And many companies need to have that discussion, says Weede, citing a Deloitte study showing that 75 percent of companies’ associates don’t understand their company culture well. “Culture is not putting a ping pong table in the middle of a room or having casual dress every day,” she says. “Cultures are associates. It’s what they think, how they act, how they feel. My bet is if [employees] don’t understand the culture, then they don’t understand the mission, they don’t understand the values, and they don’t understand the goals.”
Which helps explain why Gallup says more than half of the associates in the United States are disengaged, Weede adds.
That in turn means the rewards and recognition industry will be asked more and more to use the data it captures to “help organizations solve wider HR problems or human capital problems,” Van
Dyke says. “Because in many instances, reward and recognition systems have deeper performance data than most organizations even currently realize.”
That lack of insight can be costly. In March, United Airlines suffered a public meltdown when it replaced a $300 quarterly bonus for all employees with a lottery of a $100,000 top prize, Mercedes automobiles and vacation packages, and smaller prizes in
the $2,000-$5,000 range. The result was enraged employees, especially once the media picked up the story and started reporting on how much money the new bonus lottery would save the company.

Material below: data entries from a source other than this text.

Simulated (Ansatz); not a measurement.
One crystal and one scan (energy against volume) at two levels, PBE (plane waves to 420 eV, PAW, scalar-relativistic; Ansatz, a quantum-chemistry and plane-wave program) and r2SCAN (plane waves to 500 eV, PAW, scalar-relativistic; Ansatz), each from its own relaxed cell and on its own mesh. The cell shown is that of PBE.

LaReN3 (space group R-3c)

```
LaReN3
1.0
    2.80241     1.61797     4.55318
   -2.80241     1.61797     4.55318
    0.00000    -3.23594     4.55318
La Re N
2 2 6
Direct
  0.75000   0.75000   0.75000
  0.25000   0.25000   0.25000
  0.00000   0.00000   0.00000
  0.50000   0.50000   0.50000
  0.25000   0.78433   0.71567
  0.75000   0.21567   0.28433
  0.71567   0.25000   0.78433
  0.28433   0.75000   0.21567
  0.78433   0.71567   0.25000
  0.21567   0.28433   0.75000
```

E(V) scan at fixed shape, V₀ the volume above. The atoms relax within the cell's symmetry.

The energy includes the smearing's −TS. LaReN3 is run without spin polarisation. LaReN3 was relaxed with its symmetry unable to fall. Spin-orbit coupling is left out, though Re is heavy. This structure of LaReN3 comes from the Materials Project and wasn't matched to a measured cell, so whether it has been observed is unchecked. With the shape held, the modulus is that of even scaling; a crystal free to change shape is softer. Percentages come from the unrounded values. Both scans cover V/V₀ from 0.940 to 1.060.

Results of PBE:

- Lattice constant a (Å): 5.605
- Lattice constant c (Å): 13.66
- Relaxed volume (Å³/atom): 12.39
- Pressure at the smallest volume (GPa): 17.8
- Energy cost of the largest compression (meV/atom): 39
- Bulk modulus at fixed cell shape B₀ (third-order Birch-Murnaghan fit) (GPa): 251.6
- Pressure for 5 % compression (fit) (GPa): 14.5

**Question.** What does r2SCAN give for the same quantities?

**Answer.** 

There is a lot of academic research showing how motivating tangible and experiential awards like those trips are, Blank says. And the lottery idea has plenty of precedent
in the incentive business in the form of
“spin and win” games so popular as
dealer channel programs. But it is never
a substitute for fair compensation, and it
is certainly not a good idea to take away cash compensation -- and there is plenty of research showing that regular cash bonuses are soon viewed as compensation -- says Blank.
In behavioral science this is called loss aversion, says Van Dyke. It means simply that you will fight harder to hold on to what you have than you will to gain something new. And, she adds, people will “put in even less effort in once it has been removed.”
If United had done a controlled experiment with a small group of employees, the company would have been able “to see how it would play out,” Blank says. “How people would feel about it and how it would affect performance.”